The Times, 16 February 2008

Notebook

Now, don’t pity me, but the last time I went on holiday, it was the 90s. And that was a school trip. I haven’t gone away once this millennium – even I’m embarrassed by how tragic that sounds. It isn’t even because I’m so wedded to my work that I can’t leave my desk, or because I’m so skint that I have to choose between a loaf of bread and jet-skiing in Barbados. At least, not lately. It’s because my boyfriend and I are not a powerful force when it comes to holiday decisions. I don’t want to go to a beach, because I only have long black clothes, and they’ll look weird near sand. He doesn’t want to walk the length of Hadrian’s Wall, because he can’t see a good time when it’s wearing hiking boots and eating squashed sandwiches from a rucksack. We’d both like to go to New York, but I don’t really know if the visa waiver thing is still happening, or if the FBI will take my fingerprints, and then frame me for a murder committed by a one-armed man. And that’s before I’ve worried about what might happen to the house in our absence. There’s more than one one-armed man, bent on a life of crime, you know.

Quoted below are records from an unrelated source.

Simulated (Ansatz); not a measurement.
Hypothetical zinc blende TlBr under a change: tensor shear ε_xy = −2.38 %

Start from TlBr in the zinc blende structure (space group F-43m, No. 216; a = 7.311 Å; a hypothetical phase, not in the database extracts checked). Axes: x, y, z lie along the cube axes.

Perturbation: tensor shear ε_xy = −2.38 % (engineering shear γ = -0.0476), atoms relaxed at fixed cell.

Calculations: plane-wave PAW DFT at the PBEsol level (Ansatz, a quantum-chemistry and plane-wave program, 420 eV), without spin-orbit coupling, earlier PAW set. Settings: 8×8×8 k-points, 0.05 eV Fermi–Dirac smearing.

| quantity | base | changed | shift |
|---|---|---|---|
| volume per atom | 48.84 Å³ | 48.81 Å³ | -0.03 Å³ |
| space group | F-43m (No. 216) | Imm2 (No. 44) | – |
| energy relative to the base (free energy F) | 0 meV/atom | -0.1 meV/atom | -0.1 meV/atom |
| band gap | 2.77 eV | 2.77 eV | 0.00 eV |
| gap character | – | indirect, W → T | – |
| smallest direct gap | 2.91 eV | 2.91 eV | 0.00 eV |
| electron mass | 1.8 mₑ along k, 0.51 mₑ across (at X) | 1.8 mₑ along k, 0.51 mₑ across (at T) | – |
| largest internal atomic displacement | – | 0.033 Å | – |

So it’s reassuring to read this week that Dmitri Nabokov, asked to burn his father’s last book, Laura, thirty years ago, has still not quite managed to decide whether filial piety or artistic imperative is the stronger motivation in his life. Thirty years of procrastination is pretty impressive – it makes those of us who leave their tax returns until the last week of January look positively efficient. What can he have been waiting for, for all this time? It doesn’t take thirty years to find a book of matches and a grate. Or if burning seemed a bit melodramatic, the price of shredders has really bucked the inflation trend. You can get one for less than twenty quid at Rymans. Or if you’d like to splash out, for £39.99 they have one that eats staples, credit cards and CDs. Which pathologically paranoid person wouldn’t want one of those? If it can julienne vegetables as well, I might get one. It’s hard to imagine I’d ever need any other kitchen or office appliance.

Artists are surprisingly keen to see their work go up in flames. Kafka didn’t want his unpublished work to see the light of day, and Virgil spent ten years working on the Aeneid, which he still considered unfinished when he died, demanding it be consigned to a fiery grave. Lucky Augustus ignored him, or my A-Levels would have been terribly boring. I suppose I’d have had to do the Georgics, Virgil’s farming treatise, instead. And really, would you rather read about the fall of Troy, the doomed love affair with Dido, and Aeneas’ descent into the underworld? Or advice on how to keep bees? Even if you’re not afraid of bees, which I am.

I think writing a book is probably a lot like having a child – you mostly love your creation with a demented passion, but one afternoon in, say, a hundred, you would willingly hand it to social services and tell them to keep it. Nabokov wanted most of his work destroyed at one point or another, even Lolita. And that would have been a genuine tragedy. Quite aside from the loss to literature, if the world hadn’t had Lolitac, what would Woolworths call their children’s bed range?

Neither authors nor parents are always right, about their offspring or anything else. If I’d followed my parents’ advice I’d be a lawyer by now. And although that would have been better for me in the long-term financial sense, it would have been worse for me in the short-term ocular sense. I think I’d have lasted less than a week before applying a finely-sharpened HB pencil to each eye.

So, how should Dmitri resolve his quandary? One enterprising Times reader has suggested that he could photocopy the originals, then burn them. It’s hard to argue with that kind of pragmatism. I was once at school with an orthodox Jewish girl who would cheerily travel on Saturdays, because her bus pass meant she wasn’t technically spending money. The Talmud, obviously, had little to say on the subject of the bus pass (although, conversely, it does mention Oysters – forbidden, alas), so she gave herself the benefit of the doubt. Perhaps Dmitri could do the same kind of thing. After all, what difference could it possibly make to Nabokov’s reputation, if his final work is fragmentary, or not especially great? He’s Nabokov. His name appears in a song by the Police, even though it’s really hard to rhyme. When you’re so much more successful than your critics, let them say what they want.